Co-Op Community Farm
The Farm is an evolving collaborative project dedicated to improving the community of Big Bend through productive healthy agricultural practices. **To see some of the recent BBCLT farm and garden activity, click/tap here (or click/tap “Pictures” in the menu bar above).
Our Goals Include:
1.To educate ourselves and the public about sustainable agriculture and permaculture techniques
2. To provide jobs, training and internships to local residents
3. To produce and provide locally-grown food to our wider community
4. To raise funds in order to sustain our operations and fund future projects
5. To responsibly steward agricultural land for perpetual community use
Current Plans
The Farm is currently comprised of several pastures, a two-story historic barn, an experimental hugelculture cultivation area, and a half-acre fenced garden space (located along Big Bend Road). We are experimenting with different kinds of gardening techniques and food crops, while installing more fencing and integrating rotational livestock grazing. We aim to plant more fruit and nut trees, improve the farm’s water systems, continuously build better topsoils, create a permaculture education program, produce a surplus of fresh and preserved food, and continue to grow the network of our amazing volunteer farming and gardening enthusiasts.
Some of our main activities are:
•Building Healthy Topsoil
•Vegetable and Fruit Gardening
•Livestock Grazing
•Oil Seed Production Experimenting
**To see more BBCLT farm and garden pictures, click/tap here (or click/tap “Pictures” in the menu bar above).
Some of the Farm’s History and Visions
BBCLT is based on an incredible 34 acre farm in Shasta County California, nestled at the edge of the downtown center of the very small rural mountain valley town of Big Bend. Formerly known locally as “The Duck Farm,” this beautiful and diverse paradise is becoming a productive community farm and a regenerative agricultural educational center to serve and improve the tiny blossoming ecovillage. The farm has abundant water resources (including a spring-fed creek wetlands, and a small pond), fertile pastures, a large garden, a small orchard, and some forested sections. It also has a two-story barn, a quonset hut residence, and several useful farm sheds.
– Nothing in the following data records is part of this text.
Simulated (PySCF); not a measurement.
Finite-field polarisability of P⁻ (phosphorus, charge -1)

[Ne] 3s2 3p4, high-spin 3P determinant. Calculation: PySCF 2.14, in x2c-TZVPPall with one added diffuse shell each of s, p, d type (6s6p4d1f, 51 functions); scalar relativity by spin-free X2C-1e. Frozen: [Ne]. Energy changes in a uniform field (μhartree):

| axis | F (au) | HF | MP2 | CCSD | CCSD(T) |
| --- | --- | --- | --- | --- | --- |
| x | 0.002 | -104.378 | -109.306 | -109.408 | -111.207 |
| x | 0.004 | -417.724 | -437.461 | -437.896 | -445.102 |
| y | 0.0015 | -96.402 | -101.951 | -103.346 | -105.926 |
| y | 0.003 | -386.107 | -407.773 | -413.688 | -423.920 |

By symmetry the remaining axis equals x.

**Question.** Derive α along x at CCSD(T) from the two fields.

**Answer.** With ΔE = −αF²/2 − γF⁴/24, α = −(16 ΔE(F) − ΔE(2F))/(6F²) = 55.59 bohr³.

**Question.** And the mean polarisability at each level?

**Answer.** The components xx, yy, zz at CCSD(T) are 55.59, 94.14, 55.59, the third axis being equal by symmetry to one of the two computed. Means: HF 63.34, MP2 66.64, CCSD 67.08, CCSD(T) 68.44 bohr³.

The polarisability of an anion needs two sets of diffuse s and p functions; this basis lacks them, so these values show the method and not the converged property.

The BBCLT’s initial project goals for this incredible site are to produce a wealth of farm-raised food, and to become a community showpiece for the town and the region. This farm has already become a small haven of bio-diversity and food production that will eventually attract many participants and visitors, while creating an economic force in the community, providing a variety of useful and needed services and facilities.
The Evolving BBCLT Hugel Bed Experiment: There are many amazing tools in permaculture practices. A technique taught by Austrian rebel farmer Sepp Holzer, the “Hugelkulture” (or in English, “Hill Planting” or “Raised Bed”) is one experimental farming method that was installed on the BBCLT’s north pasture in 2013.
The raised “Hugel beds” were constructed using locally borrowed equipment to bury locally-sourced woody debris under the mounds. This material under the topsoil can theoretically serve many purposes, including retaining soil moisture while the decomposition generates heat and nutrients for the plants above them for years after their creation. The mounds can also prevent soil compaction and increase the planting area. The heat, moisture, and windbreak these large raised beds create can make micro-climates, allowing a wide variety of plant species to thrive.
In 2019, after several years of “Hugel vernachlässigen” (or in English, “Hugel neglect”), the BBCLT farm directors decided that the Hugel Beds were too steep and tall for easy cultivation use, so the beds were modified to be shorter, more flat on top, and easier to access for planting, weeding, watering, and harvesting.
In the future, the experimental Hugel Beds could be planted with fruit and nut trees, along with many other kinds of perennials mixed throughout, and even some grains and grazing crops. Livestock can also be integrated into the system.